Beloved by Toni Morrison (1987)

When I don’t post anything for more than a month, we know school has started, and my reading decreases from 3-5 books a month down to 1 or 2. Beloved took me almost a month to get through, but it was worth the struggle I felt at the beginning trying to make sense of the story’s timeline.

I last read this book in the early 1990s, and while I remember it as a horrifyingly powerful story, it affected me much more profoundly this time. I was not a mom in the early 90s, and being a mom makes a huge difference in understanding Sethe and her actions. She escapes slavery with her infant child, but she is haunted by slavery’s impact on her life forever. Set in Ohio in the 1870s, the narrative moves back and forth in time from her years as an enslaved child who never knew her own mother, to her post enslaved years (as a mother of four) in which she cannot escape the past because the past won’t let her go. Her very brief time of happiness is cut short when slave catchers show up at her home in the free north, a day that forever changes her life.

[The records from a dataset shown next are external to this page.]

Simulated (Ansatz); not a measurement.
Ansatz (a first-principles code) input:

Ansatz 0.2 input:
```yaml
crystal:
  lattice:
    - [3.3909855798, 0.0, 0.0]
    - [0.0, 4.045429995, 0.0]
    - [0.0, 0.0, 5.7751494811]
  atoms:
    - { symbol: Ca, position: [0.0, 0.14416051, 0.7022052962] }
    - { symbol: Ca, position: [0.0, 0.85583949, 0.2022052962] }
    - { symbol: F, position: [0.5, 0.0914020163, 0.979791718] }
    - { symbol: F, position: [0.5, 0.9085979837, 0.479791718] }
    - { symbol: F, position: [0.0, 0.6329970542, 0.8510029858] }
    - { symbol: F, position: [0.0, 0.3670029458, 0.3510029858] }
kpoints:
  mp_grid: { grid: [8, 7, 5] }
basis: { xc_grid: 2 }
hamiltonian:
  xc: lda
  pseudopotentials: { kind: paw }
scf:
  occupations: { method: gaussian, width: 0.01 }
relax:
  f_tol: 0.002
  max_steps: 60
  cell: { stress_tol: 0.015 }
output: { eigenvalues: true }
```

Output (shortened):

Morrison can capture the most horrifying details of enslaved people in just a few lines of images so powerful they suck the breath out of you. She drops them in at unexpected times–often in flashback–which makes the punch hurt that much more. In the time of Black Lives Matter and new attention to racial inequity, this is a must read (or a must re-read). It won the Pulitzer Prize in 1988, and five years later Morrison was awarded the Nobel Prize in Literature.